Despite Milton Bradley’s reputation as a troublemaker and a hothead, I have to give him credit for saying lots of the right kind of things in meeting with the Chicago media after his signing Thursday to a 3 year, $30M contract.
First, from this article:
“I didn’t call my mom and tell her because I wanted her to just find out from watching TV. But she called and left me a message. And I played it back several times. I could hear her voice cracking on the message.”
“My mom worked 35 years as a grocery clerk. Thirty-five years and was able to retire a few years back. Just a tremendous blessing.”
He uses the word “blessing” a lot:
“I’d like to take a little wordplay and switch up Lou Gehrig’s speech about being the luckiest man. I don’t believe in luck. I believe in blessings, and I consider myself the most blessed man on the face of the earth today. I’ve been through trials and tribulations and adversity. Standing here today, I’m pretty humbled.”
About his volatile past:
“The past,” he said. “If we could leave it there … I’ve seen a lot of cute headlines about me talking about everything. People that never met me speaking about me. I think it’s not very intelligent to speak about someone you’ve never met.”
And from this blog post, I like his approach to hitting:
“My focus at the plate is just try to get on base,” he said. “A lot of people say they try to get a hit. I’m just trying to get on base. I’m going to make the pitcher throw me three strikes. If I get the first one and it’s a good one and that’s what I want and I’m looking for it, then I’ll hit that one. For the most part, I’m going to make the pitcher work. I want to get a good strike to hit. If I swing at strikes, I’m going to be successful.”
About why he likes number 21:
“It’s a number they first gave me in rookie ball,” he said. “I just kind of stuck with it. You can’t wear 42 anymore (it’s retired in honor of Jackie Robinson). I always said that 21 is half of 42. If I can be half the player, half of the person, Jackie Robinson was, I’ll be a success. That’s my motto.”
I’m normally pretty tentative about bringing in players with baggage, but I have to admit, I like what I’m hearing from Milton Bradley.
And he led the entire American League in OBP (.436) and OPS (.999) in 2008. That’s a lot of O’s and P’s. He did this as a DH, though, and he’s had some injury history, so there is some concern about his ability to stay on the field as an everyday player. And even if he does, can he produce anywhere near those numbers?
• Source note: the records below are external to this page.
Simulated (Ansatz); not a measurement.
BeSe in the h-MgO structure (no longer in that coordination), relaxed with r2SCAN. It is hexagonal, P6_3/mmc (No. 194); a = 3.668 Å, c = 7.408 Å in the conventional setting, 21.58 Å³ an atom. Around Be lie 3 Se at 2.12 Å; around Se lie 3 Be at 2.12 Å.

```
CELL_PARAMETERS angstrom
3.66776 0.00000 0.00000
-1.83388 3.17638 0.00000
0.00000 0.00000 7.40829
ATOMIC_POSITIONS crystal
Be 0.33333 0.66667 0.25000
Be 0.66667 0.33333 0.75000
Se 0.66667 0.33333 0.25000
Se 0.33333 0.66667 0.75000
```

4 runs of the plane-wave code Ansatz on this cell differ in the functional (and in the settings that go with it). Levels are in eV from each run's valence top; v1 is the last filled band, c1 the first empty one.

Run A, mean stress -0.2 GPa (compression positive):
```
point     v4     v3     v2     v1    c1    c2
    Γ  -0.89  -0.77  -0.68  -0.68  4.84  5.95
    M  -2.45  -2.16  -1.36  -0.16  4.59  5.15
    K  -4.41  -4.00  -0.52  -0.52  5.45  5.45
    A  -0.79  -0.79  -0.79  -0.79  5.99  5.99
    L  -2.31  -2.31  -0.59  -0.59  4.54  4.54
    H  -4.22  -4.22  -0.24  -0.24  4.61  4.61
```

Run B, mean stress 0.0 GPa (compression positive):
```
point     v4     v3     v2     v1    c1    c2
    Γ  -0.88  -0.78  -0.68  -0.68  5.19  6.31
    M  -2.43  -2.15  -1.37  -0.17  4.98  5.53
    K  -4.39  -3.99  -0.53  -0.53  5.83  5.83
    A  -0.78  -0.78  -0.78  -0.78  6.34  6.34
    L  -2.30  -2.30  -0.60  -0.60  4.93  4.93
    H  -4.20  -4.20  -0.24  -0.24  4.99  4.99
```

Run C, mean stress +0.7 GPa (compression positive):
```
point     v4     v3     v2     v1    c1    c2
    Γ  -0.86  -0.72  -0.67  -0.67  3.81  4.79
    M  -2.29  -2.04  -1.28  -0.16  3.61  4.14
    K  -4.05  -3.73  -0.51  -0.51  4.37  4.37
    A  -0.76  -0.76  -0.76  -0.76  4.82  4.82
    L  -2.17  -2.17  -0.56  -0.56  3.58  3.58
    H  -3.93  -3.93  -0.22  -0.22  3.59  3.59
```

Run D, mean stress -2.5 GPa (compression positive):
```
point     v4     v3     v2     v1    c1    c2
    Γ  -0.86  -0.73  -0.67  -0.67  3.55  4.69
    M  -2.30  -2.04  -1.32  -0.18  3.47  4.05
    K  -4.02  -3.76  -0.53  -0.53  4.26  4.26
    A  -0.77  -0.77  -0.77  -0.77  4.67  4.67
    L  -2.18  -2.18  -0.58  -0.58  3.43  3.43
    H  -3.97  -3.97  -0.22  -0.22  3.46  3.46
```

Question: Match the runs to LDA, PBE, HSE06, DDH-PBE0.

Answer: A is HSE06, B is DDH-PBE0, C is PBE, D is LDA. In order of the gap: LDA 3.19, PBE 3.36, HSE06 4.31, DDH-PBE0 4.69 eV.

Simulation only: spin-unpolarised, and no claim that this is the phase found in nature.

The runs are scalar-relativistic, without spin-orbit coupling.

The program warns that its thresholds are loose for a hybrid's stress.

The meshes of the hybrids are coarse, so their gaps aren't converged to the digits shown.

As for being a hothead, time will tell. Maybe he brings a little bit of passion and intensity to the clubhouse, which is good. Every team — especially teams that plan to win championships — needs a player who isn’t afraid to call out players who are dogging it or otherwise hurting the team. And it can’t be a pitcher, like Carlos Zambrano, who is definitely a hothead, probably too much of one. The Cubs seem to need a little more leadership and intensity, and maybe Bradley can supply that.
Or, maybe that’s just wishful thinking.
Who knows? People acquire reputations; some are deserved, some aren’t. But even for those that are deserved, people can change, especially when given the right combo of teammates, manager, fan base, and media treatment. You just never know how a new teammate is going to work out.